As a result of participating in the prototyping weekend conducted during UPSingapore, I was able to massage and mangle a number of datasets, graciously made available by private and public organisations. One of the datasets that I managed to sink my teeth into was the collection of geocoded cab data collected over a 24 hour period on the 15 of May 2012 for 15,694 cabs.
From the data, I was hoping to observe the behavioural patterns of cabs in Singapore.
I started by comparing the differences between available and occupied cabs.

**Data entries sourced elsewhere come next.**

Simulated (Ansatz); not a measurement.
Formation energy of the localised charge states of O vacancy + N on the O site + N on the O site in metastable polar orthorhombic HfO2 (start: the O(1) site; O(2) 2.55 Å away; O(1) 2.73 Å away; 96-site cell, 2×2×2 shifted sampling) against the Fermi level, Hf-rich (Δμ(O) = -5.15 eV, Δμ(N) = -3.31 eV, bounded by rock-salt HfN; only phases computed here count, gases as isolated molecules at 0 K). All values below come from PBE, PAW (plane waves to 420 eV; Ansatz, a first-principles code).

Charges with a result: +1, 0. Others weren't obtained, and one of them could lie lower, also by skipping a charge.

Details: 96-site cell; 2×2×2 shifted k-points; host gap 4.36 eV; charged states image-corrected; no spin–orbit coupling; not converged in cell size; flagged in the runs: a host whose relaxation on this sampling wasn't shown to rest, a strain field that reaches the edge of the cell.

Based on this comparison, a couple of behaviours reveal themselves. As expected is the concentration of available cabs to the east, lined up at Changi Airport. Whilst the rest of the available cabs are generally distributed throughout the heartlands, possibly performing random walks in search of passengers. Occupied cabs, on the other hand, tend to favour major roads and expressways. Also to note is the lack of available cabs along the southeastern coast of the island.
Below is the animated visualisation, visualising cabs from 4pm to 10pm.
Central Business District
The dataset is pretty expansive, affording us to zoom into regions to take a look at how cabs behave at a more localised level.
Bounding ourselves to the Central Business District, it might be interesting to observe their behaviour as they cater to the peak-hour crowd, knocking off from work.
An alternative perspective to the data is to focus on the pick-up points or destinations. With this, the focus returns to the Central Business District, plotting all routes that either originate from the area, or end within the district.
To note is the behaviour of passengers, rather than cabbies, that passengers seem to prefer to drop-off on main roads, whilst the pick-up locations are more dispersed.
Fans of the Final Fantasy series might note the resemblance between the visualised routes with Lifestream of Final Fantasy 7. Unintentionally, I find this to be an apt analogy.